Tuesday, September 17, 2013

Running Randomness

Out for my solitary 4 miler this morning (which sucked butt, btw...more on that later).  When I'm about a mile and a half in, I see something in the grass.  Normally it's a rabbit and will scurry off.  And sometimes they'll run in the direction I'm running....then dart across the sidewalk....then back....then sprint ahead.  I'm all like "I'm not chasin' you lil' bunny fo-fo....just stop" but they don't seem to listen.

Anywho...in the grass.  I see something that appears to be crouched down.  I could tell it wasn't a rabbit and first thought was a bobcat kitten/cub as it was small.  Shortly there after, I got a little nervous as a kitten will have a momma near.  Now....being from the country, I know that if I'm not a little animal/rodent or a chicken....I'm fine.  But still, coming upon a bobcat isn't the most fun thing on a jog.  I did have a quick thought of "well....this can be my interval training".  As I get within 10 yards, it starts across the sidewalk and I hear *click-click-click....* and I realize that I'm coming upon an armadillo.  They're docile and more scared of you....and they are the worlds worst animal at getting across the street.  So....the armadillo realizes that I'm coming up and quickly heads back the other way.

That interaction and the thought of the senseless murders of armadillos every year on Texas streets by out of control cars and truck.....brought me back to a FB post I saw not too long ago.
The Balloon says "Get Well Soon"

Then....with the armadillo being the State Animal of Texas (actually the Nine-Banded Armadillo), I thought of all the cool facts of the armadillo that we were taught in school.

**Armadillos have four babies at a time, always all the same sex. They are perfect quadruplets, the fertilized cell split into quarters, resulting in four identical armadillos.

**Armadillos get an average of 18.5 hours of sleep per day.

**Armadillos can walk underwater.

**Armadillos are the only animal besides humans that can get leprosy.

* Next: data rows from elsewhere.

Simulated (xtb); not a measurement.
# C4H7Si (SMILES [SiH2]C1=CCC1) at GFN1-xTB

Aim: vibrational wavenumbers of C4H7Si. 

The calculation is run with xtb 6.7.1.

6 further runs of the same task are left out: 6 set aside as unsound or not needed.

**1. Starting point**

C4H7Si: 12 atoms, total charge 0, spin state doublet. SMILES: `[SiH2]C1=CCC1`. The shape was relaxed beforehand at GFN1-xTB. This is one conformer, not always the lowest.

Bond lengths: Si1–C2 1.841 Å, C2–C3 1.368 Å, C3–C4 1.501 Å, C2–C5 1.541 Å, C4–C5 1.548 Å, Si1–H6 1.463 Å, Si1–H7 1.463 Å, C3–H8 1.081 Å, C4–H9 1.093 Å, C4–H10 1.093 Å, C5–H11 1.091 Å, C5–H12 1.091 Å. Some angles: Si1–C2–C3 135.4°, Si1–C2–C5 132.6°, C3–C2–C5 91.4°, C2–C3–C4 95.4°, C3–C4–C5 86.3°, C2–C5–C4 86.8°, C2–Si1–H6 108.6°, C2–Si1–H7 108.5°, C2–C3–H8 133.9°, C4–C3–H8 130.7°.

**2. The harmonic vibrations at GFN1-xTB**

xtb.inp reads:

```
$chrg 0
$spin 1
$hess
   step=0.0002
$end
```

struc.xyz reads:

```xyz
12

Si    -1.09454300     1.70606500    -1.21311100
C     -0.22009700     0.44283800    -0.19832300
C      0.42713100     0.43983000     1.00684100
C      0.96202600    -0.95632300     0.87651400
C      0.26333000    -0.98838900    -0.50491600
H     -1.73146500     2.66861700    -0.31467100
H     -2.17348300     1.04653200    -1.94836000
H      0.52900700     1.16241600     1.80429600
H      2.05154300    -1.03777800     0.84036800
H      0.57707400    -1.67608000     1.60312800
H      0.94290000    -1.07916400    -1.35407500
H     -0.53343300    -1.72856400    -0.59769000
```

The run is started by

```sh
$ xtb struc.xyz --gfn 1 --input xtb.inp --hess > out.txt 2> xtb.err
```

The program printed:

**When an armadillo is frightened it jumps straight into the air.

**Armadillos can be housebroken.

**Armadillos have a very low need of oxygen. Even when burrowing they can stop breathing for 6 minutes by storing air in the trachea and wide bronchus.

**The name "Armadillo" comes from the Spanish explorers word meaning "Little Armored Thing"

So that was my morning.  Oh....and the run sucked because I ran slow and it was hot (80 degrees) and humid and no wind to cool the body down.  Ran 4.01 in 44:45.  That's absolutely horrible.


  1. huh

    we don't have armadillos in Australia. You've armed me with an arsenal of random information!